Talos
At this point, I was quite a ways into this project; about 15-18 months of off-and-on work. It was very complex, with a long list of Ansible playbooks and roles, a custom CLI, several additional repositories for GitOps, a half-implemented AI agent and a half-implemented MCP server, multiple filesystems, complex mesh networking...
The complexity was (and still is) a large part of the point; I wanted a bustling, lively cluster full of ephemeral, dispensable services, with an architecture in the fashion of one designed by multiple teams organized chaotically. A lot of chatter, a lot of noise. Much ado about nothing. That's all fine, and that was working more-or-less as intended.

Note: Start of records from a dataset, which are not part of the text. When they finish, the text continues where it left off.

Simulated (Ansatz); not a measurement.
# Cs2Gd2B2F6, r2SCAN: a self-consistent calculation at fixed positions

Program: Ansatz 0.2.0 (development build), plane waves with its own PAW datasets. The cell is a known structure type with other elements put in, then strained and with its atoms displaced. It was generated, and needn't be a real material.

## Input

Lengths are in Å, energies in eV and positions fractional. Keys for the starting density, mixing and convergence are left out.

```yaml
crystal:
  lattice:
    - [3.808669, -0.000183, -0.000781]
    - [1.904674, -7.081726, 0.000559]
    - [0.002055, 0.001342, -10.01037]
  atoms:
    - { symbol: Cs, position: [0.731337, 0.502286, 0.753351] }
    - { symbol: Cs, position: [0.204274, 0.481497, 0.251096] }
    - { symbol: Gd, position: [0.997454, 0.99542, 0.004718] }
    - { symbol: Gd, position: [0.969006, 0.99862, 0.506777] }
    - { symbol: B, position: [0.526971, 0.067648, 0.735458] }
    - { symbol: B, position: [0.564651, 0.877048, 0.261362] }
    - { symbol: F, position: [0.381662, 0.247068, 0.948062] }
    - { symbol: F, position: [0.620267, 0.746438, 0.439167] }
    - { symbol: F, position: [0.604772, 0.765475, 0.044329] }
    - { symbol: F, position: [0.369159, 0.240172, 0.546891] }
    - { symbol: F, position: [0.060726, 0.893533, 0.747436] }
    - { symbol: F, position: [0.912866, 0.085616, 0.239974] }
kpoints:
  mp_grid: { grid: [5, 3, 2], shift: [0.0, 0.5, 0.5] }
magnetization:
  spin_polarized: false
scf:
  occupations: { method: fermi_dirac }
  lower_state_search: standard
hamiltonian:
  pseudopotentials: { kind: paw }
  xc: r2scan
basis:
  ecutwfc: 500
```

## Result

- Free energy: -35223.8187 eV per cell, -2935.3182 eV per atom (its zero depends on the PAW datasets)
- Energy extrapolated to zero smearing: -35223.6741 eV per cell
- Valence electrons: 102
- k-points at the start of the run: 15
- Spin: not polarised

But this month (September 2025) I found myself dissatisfied and yearning for the Holy Grail of infrastructure, which (currently at least) can be summarized as everything being declarative.
Back when I first tried Kubernetes, in... IDK, 2016 or 2017... I quickly became frustrated with running Kubernetes on Debian and made the leap to CoreOS, which is confusingly different from what I now understand to be CoreOS and is closer to what I believe is called Flatcar Linux. Apologies if I'm getting any of that wrong; the reasons why will likely beome clear.
I had four old Dell Optiplex PCs, which I threw 32GB RAM apiece on, installed VMWare (this was before I knew about Proxmox), and created four VMs on each PC so that I had a 2D matrix of 16 VMs. I set up another VM to host Matchbox and then wrote Ignition configurations (again, I might be wrong about the naming here) so that each VM, with its distinct MAC address, would PXE-boot CoreOS and form a Kubernetes cluster, then install some other manifests and host some services. I learned a lot, aged quickly, etc. I upgraded Kubernetes, I followed Ignition through its godawful rebranding as "CoreOS Matchbox Configurator" or something equally appalling, etc.
But this was a homelab, and as has generally been the pattern with my homelabs, I installed services like Plex and such that "mattered" and that needed to be "stable". So however much the VMs started out as "cattle," the cluster itself became a sort of "pet". And the complexity of the infrastructure and my lack of effective ops knowledge (compounded exponentially by my ginger treatment of the cluster) of course led to something that I didn't touch and ended up replacing with a normal "pet" server that was easier to reason about. The cluster languished and at some point I broke it down and sold the parts.
But that cluster of VMs remained a fond memory, especially because I could absolutely bork a node beyond all recognition and then... just...reboot. The specification of the cluster either worked or it didn't, and the cluster would either conform to its specification or it wouldn't; no confusion or misconfiguration arising from past states, no filesystem clutter, no need to consult my notes when an SD card shat blood or a new node was added.
So I definitely took note of Talos Linux when I first started hearing buzz about it a couple years back. But the time wasn't yet ripe. I wanted to play with some other systems - Slurm, Nomad, Docker Swarm, etc.
Now I've done that, and I think I'm fairly satisfied with my flirtations. I was very interested in Slurm and HPC, and proud of the cluster I'd built out, but I wasn't able to get any traction applying for the few relevant jobs I found in the area. Nomad's cool, but it seemed like any place that ran Nomad was equally fine with someone who had Kubernetes experience. I don't know if I ever saw anyone explicitly mention Docker Swarm.
So the few concerns I had about shifting to Talos and "fulltime" Kubernetes evaporated, and the hybrid approach of running bare-metal services and Kubernetes services and Nomad services was starting to be a PITA.
This chapter of the CLOG is therefore kind of a tombstone on the old structure and marks the cluster's transition to a new infrastructure based on Talos. Currently, I'm not netbooting (that'll come later), and not all of the nodes are running Talos (it's not supported on Pi 5s, and I haven't gotten around to installing it on Velaryon), but I have gotten it installed on the 12 RPi Bs, and I'm figuring out how to manage the Talos configuration in a GitOps-y way with Talhelper. My findings there are not terribly interesting, and given that I'm a rank newbie I'm concerned about spreading misinformation and antipatterns.
But I'll pick up in the next chapter with... something of interest. I hope.